The Board also approved the transfer of Mike Hembrey to the position of maintenance/bus scheduler.
In other business:
*The board approved an increase in mileage reimbursement from 29 cents to 40 cents.
*Voted to remain with Dwight Jones, student insurance provider.
*The board approved a slight increase in breakfast and lunch prices. Student lunch prices will go from $1.25 to $1.50 and breakfast prices from 75 cents to $1. Adult lunch will go from $2 to $3 and $1.25 to $1.50 for breakfast. Extra milk will go from 25 cents to 35 cents a carton.
*The board approved the transfer of Zac Wells from Buffalo Island Central to Manila.
*The board reviewed a recommendation from the personnel policy committee on attendance incentive. The board voted 7-0 to send it back to the committee to review and for revision.
*The board approved the model policies reviewed from last month and will review the high school and middle school policies to be discussed at the next meeting. Castor pointed out the policy decisions are very important. They will have to be acted on next month.
*The board discussed with High School Principal Pam Chipman a proposed attendance policy giving students six excused absences and four unexcused absences per semester. Students will have the option to go before an attendance committee to have absences reviewed if they have to miss more than the allotted days.
"Teachers can't be accountable to teach if the students aren't there," Chipman said. "It is a real problem. I am telling you it is out of control."
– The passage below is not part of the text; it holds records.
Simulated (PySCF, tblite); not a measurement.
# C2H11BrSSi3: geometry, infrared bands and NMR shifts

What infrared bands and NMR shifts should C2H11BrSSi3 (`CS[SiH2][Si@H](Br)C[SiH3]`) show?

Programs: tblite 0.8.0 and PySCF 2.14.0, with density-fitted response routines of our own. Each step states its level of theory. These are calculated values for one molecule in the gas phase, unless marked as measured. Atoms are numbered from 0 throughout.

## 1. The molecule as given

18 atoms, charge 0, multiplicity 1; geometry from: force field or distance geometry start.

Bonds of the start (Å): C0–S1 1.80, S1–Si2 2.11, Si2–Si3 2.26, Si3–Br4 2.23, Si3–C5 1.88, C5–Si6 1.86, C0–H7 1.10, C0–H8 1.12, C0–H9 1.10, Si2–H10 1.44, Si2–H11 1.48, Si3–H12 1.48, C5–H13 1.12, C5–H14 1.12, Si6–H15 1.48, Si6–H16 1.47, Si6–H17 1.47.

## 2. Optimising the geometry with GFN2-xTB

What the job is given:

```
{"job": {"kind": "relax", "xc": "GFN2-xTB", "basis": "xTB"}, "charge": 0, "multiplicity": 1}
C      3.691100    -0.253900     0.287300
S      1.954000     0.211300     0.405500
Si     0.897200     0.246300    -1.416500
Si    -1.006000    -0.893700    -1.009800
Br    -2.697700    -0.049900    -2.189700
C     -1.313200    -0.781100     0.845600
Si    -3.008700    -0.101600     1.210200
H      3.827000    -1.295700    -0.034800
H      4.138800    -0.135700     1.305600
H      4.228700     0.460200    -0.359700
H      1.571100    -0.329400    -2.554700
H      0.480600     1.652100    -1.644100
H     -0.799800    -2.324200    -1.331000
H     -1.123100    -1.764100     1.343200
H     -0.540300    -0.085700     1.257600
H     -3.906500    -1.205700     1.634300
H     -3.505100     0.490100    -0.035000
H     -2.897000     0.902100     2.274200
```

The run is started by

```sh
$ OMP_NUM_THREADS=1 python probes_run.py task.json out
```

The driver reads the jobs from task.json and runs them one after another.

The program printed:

Board member Reinhart discussed the tardy policy. He said if a student schedules a doctor or dentist appointment first thing in the morning and hurries to get back to school before the first period is over, he did not think it should count toward three tardies being an absence.
Chipman said she would look at the existing tardy policy if the board wanted her to. It is not part of the proposed absentee policy.